Another criticism of Biden from the left is that he needs to be more forceful in fighting climate change, but that is challenging in light of the U.S. Supreme Court’s late June ruling, 6-3, in West Virginia v. EPA — which limits the Environment Protection Agency’s ability to regulate power plans. With the ruling, the High Court isn’t fighting climate change, but promoting it.
One thing Biden has accomplished that former President Donald Trump never accomplished during his four years in the White House is a major border agreement with Mexico.
Mexican President Andrés Manuel López Obrador has agreed to spend $1.5 billion over the next two years on border control technology. Contrary to the claims of far-right MAGA Republicans, the Biden Administration isn’t for “open borders.”
In a Twitter thread posted on July 18, conservative Never Trump journalist David Frum posted, “Given his party's weak performance down-ballot in 2020, Biden over-performed on delivering a Democratic agenda. Arguably, indeed, he delivered more than was wise from his own personal point of view. If he'd delivered less for his party, he might be polling better for himself.”

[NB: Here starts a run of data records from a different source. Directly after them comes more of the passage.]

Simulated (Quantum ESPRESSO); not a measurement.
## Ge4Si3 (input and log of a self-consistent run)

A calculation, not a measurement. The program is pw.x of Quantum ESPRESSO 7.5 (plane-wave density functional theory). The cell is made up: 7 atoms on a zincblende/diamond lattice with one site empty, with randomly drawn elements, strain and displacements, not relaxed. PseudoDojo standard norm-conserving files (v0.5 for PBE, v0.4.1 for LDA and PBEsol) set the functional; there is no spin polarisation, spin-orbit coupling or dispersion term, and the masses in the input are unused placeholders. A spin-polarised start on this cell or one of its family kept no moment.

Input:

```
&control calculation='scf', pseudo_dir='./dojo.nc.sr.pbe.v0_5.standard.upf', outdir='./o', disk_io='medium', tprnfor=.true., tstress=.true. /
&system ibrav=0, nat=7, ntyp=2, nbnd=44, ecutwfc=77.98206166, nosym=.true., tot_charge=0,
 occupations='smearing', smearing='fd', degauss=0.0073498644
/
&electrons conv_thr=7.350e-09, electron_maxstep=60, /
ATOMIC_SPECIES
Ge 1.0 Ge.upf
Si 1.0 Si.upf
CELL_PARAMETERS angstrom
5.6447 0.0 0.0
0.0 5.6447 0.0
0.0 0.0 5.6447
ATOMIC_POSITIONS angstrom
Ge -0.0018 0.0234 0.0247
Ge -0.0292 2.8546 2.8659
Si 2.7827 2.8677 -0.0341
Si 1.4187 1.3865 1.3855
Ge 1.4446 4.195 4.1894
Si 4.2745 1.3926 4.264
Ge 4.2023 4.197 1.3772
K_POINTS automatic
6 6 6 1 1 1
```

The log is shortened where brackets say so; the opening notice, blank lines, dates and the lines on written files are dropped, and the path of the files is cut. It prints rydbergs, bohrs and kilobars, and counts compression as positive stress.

Lorenzen wraps up his July 18 article with a message for pundits: Critique Biden’s record, but leave his age out of it.
“Biden is old, but that isn’t the problem,” Lorenzen argues. “Rather than succumb to lazy generalizations, we should question the barriers we construct — for the old and the young — to get involved in politics. Instead of critiquing politicians for their age, we should be having a conversation on how we can build a political system where every generation is included and age really is just a number.”